Remove `MPI.COMM_WORLD.barrier()` in `get_data_loaders` function in `torch_example.py`

Helmholtz-AI-Energy / propulate

Propulate is an asynchronous population-based optimization algorithm and software package for global optimization and hyperparameter search on high-performance computers.

https://doi.org/10.1007/978-3-031-32041-5_6

BSD 3-Clause "New" or "Revised" License

32 stars 6 forks source link

Remove `MPI.COMM_WORLD.barrier()` in `get_data_loaders` function in `torch_example.py` #113

Closed mcw92 closed 6 months ago

mcw92 commented 7 months ago

In the torch_example.py tutorial, the get_data_loaders function is called in the ind_loss function, i.e., every time an individual is evaluated. However, the MPI.COMM_WORLD.barrier in the get_dataloaders function, which should prevent conflicts when potentially downloading the dataset for the first time in parallel, imposes an explicit synchronization point during the Propulate optimization, that we definitely do not want to have. This should be fixed / removed.
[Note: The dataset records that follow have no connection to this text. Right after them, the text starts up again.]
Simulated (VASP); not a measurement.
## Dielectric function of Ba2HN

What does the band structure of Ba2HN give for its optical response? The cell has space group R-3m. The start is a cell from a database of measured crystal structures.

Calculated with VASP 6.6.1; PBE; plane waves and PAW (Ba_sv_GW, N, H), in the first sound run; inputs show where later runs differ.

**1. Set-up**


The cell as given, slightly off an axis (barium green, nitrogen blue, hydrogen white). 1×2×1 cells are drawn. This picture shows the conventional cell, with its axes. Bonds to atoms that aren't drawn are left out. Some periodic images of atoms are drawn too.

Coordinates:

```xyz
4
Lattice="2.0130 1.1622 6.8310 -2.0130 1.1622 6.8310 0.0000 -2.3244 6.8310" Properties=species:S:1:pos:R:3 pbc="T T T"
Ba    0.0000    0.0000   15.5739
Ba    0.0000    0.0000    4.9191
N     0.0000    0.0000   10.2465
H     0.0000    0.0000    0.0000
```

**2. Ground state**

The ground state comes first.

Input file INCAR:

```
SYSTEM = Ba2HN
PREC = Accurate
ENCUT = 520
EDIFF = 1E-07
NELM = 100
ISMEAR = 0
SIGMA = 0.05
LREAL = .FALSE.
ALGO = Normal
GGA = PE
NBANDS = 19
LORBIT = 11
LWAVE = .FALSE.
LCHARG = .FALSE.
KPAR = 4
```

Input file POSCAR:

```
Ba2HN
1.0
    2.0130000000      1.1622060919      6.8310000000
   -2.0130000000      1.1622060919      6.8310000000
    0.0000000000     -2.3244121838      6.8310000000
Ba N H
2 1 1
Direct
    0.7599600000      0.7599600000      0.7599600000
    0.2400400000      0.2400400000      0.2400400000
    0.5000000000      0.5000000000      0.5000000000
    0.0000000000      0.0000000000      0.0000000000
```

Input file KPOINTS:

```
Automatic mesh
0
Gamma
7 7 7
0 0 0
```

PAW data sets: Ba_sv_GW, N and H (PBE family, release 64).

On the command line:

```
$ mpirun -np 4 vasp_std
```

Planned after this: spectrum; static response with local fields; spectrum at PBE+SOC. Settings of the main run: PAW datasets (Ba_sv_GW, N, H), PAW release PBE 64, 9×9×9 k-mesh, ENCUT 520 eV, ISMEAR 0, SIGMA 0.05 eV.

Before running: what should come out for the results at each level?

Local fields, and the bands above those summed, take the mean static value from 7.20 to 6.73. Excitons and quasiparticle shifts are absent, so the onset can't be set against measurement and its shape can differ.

vtotiv commented 7 months ago

A possible solution would be to add an attribute to get_data_loaders(), which is set independently for every rank and checked before calling Barrier().

I solved it like this for the two examples in tutorials/surrogate/:

    if not hasattr(get_data_loaders, "barrier_called"):
        MPI.COMM_WORLD.Barrier()

        setattr(get_data_loaders, "barrier_called", True)